I may give that a shot. BTW, the biquad doesn't seem to be in the ARRL antenna book, or at least in my 16th edition.

I've been making fiberglass tubes for lightweight containers if fiberglass is any better than pvc. It is certainly lighter. Not cheap though. If anyone is curious, I can write it up as there are quite a few tricks to construct composites in your garage.

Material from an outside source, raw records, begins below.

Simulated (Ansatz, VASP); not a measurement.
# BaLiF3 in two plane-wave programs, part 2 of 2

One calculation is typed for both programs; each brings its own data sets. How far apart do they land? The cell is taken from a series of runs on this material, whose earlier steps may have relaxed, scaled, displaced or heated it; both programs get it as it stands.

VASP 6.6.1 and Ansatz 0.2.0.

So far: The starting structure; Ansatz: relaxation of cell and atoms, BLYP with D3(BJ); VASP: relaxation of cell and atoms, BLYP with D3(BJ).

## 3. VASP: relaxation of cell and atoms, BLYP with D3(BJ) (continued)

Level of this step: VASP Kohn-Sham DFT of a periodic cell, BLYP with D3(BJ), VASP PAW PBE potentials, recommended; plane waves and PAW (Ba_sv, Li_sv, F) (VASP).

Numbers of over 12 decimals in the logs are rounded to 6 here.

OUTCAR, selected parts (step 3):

Does the dish reverse the polarization?

Reply to
miso

snipped-for-privacy@sushi.com hath wroth:

There are some that would consider that to be a compliment. The way a biquad works is quite easy. You start with a single full wave loop antenna. End to end impendance is 100 to 120 ohms. Put two loops in parallel, and you get about 50 ohms. The quads are fed symmetrically (in phase) with a half wave seperation, so there's no cancellation. Add a reflector, and you get some gain.

I used to buy the fiberglass scrap from the local sailboard and sailing shops. Fiberglass is way better than PVC. The acid test is to put the material in the microwave oven and see if it gets hot (or melts). There are many different types of PVC with different characteristics. The white stuff stays fairly cool. The grey stuff gets too warm. The black stuff melts.

Incidentally, an easy test is to take your access point and slide a piece of PVC pipe over the antennas. If the material is truely RF transparent, there should be no change.

Yes. Incidentally, the correct term is that it reverses "sense" as in RHCP and LHCP. Each surface reflection changes the polarization sense.